This problem seems to be still unresolved in Aspose.Pdf 16.10.1.

Jaro

Hi Jaro,


Thanks for your patience.

The issue reported earlier is still under investigation and is not yet resolved. However as soon as we have some definite updates regarding its resolution, we will let you know.

We are sorry for this delay and inconvenience.

The issues you have found earlier (filed as PDFNET-41272) have been fixed in Aspose.Pdf for .NET 17.2.0.


This message was posted using Notification2Forum from Downloads module by Aspose Notifier.

Hi support,


It has not been completely fixed. It works with the document from the very first post (test_no_sig.pdf), but it does not with the document that sent Nayyer (test_no_sig_converted_eDane1.pdf).


I am attaching the results of XRef tables of converted documents using the following code snippet (one with false, one with true for the IsXrefGapsAllowed):


            Aspose.Pdf.Document pdf = new Aspose.Pdf.Document(file);


            pdf.IsXrefGapsAllowed = false;


            pdf.Convert(@"aspose.log.txt", Aspose.Pdf.PdfFormat.PDF_A_1B, Aspose.Pdf.ConvertErrorAction.Delete);


           


            // Save output document


            pdf.Save(@"e:\converted_aspose.pdf");


The source document was the one that sent Nayyer (test_no_sig_converted_eDane1.pdf). Even if the property is set to false, the document contains gaps in the XRef table..


The same results are for both PDF/A-1b and PDF/A-1a.


Jaroslav Ondriska

Hi Jaroslav,


Thanks for sharing the details.

The information has been associated with earlier reported issue and product team has been intimated to further look into this matter. As soon as we have some further updates, we will let you know.

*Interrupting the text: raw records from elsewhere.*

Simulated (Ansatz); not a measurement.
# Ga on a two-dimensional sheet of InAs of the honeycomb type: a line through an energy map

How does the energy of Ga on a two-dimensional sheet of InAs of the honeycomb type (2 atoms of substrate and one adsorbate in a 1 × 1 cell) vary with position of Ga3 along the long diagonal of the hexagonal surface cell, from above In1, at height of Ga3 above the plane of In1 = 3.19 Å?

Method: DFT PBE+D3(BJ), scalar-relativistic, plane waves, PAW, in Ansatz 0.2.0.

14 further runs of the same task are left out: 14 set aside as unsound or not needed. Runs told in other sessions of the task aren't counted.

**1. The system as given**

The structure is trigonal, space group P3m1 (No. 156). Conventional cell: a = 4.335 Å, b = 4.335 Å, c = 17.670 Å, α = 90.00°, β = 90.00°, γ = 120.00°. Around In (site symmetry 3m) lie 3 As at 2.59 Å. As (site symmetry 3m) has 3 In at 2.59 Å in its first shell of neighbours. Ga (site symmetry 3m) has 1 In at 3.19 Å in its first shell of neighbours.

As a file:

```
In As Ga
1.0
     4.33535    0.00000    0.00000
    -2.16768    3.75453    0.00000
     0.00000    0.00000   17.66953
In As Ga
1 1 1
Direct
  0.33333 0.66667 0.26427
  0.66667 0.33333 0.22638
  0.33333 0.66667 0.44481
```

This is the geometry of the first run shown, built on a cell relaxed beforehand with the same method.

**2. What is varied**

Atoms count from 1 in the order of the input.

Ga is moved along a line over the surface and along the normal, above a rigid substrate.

We are also facing same issue, it creates invalid pdf with sections in Xref table.
find pdf generated and signed pdf here is showing invalid : Signed pdf with LTV single sign: https://www.sendspace.com/file/ba8leq

It is still not fixed, fix it on priority and let us know.

@cyginfo

The issue was already resolved in Aspose.PDF for .NET 17.6 version and in case you are still facing it, please share respective input PDF document and sample code snippet with us. We will further proceed to assist you accordingly.